OK, this may be a somewhat esoteric subject for researchers who mainly work with Twitter data from specific countries and cultures, but over the past few weeks I’ve been working on a paper that analyses Twitter activities in the #egypt and #libya hashtags – and as part of that work, I’ve been interested in exploring the interactions between users tweeting in Arabic and users tweeting in other languages (mainly in English). Unfortunately, there’s no reliable means of identifying the language of specific tweets, or of the users who post them; while the Twitter API provides an ISO language code (e.g. ‘en’ for English, ‘no’ for Norwegian, etc.) for each tweet, this is drawn simply from the overall language setting of the user’s account, and not specific to each individual tweet itself. For users who alternate between languages in their tweeting, all tweets will be tagged with their chosen language code; for users who haven’t bothered to change their Twitter profile settings away from the default English, all their tweets will be tagged ‘en’, regardless of their actual language.

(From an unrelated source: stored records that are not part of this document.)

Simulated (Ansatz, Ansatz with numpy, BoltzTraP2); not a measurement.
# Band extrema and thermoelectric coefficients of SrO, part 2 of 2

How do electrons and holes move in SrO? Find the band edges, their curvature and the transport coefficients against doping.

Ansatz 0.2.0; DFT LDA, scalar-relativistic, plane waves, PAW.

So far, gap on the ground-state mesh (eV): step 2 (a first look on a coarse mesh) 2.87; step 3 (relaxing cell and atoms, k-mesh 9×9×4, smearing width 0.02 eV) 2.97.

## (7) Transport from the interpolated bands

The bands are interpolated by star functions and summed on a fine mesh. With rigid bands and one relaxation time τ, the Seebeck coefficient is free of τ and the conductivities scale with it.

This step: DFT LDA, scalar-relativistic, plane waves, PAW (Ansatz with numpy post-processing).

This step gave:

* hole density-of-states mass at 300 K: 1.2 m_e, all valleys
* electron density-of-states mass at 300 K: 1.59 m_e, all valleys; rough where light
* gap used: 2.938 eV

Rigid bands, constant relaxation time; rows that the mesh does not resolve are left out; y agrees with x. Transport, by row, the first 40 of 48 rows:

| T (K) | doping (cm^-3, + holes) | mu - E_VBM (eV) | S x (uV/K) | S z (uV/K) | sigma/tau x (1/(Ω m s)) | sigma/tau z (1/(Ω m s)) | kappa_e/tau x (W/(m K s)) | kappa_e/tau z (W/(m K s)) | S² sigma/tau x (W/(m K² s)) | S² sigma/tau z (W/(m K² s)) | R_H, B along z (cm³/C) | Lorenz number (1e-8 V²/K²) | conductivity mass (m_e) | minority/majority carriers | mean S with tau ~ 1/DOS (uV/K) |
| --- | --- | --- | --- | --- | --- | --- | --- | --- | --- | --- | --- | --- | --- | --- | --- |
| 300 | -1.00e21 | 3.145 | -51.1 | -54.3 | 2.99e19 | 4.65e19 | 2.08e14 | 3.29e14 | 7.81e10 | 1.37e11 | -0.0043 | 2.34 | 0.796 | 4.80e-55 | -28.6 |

So far, so unhelpful. Further, short of running every tweet through some form of automatic language recognition tool (using Google Translate or a similar mechanism, for example) – which would be extremely time-consuming for Twitter archives upwards of a few thousand tweets – it is prohibitively difficult to identify the exact language of each tweet, not least also because of the 140 character limit of tweets. In theory, if we had word corpora for all major languages, we could cross-check each tweet against those corpora to see what words from what language occur most frequently – but again, that process would be extremely time-consuming, and would probably have serious difficulties with the abbreviations and contractions which Twitter users commonly employ to stay within that limit.

A much simpler approach – which does generate somewhat less conclusive results, though – works by examining the character sets used in tweets. This is able to make only relatively broad distinctions, but it’s good enough for what I’m trying to achieve with my #egypt/#libya datasets: here, a quick qualitative look at the data suggests that the major division is between Arabic tweets and tweets in English (and to some extent in other European languages) – so the main challenge is to distinguish between Latin and Arabic character sets. This we can do, even just with a basic Gawk script.

Twitter datasets as they are generated by our standard hashtag tracking solution, yourTwapperkeeper, are available in UTF-8 encoding, leaving virtually all characters and character sets intact. Each character is assigned a specific character code, and for historical reasons, the basic characters of the Latin script (unaccented letters, standard punctuation marks, etc.) retain their traditional ASCII codes, with values below 128; beyond that range, we’re moving into accented letters, more unusual punctuation marks, and non-Latin character sets. Sadly, our preferred tool for processing yourTwapperkeeper datasets, Gawk, doesn’t cope all that well with advanced UTF-8 characters – it copes fine with single-byte character codes (i.e. below 256), but not with multi-byte character codes (above 255; it reads these as multiple single-byte characters). At least on a Windows PC, there doesn’t seem to be any way to change that behaviour, either.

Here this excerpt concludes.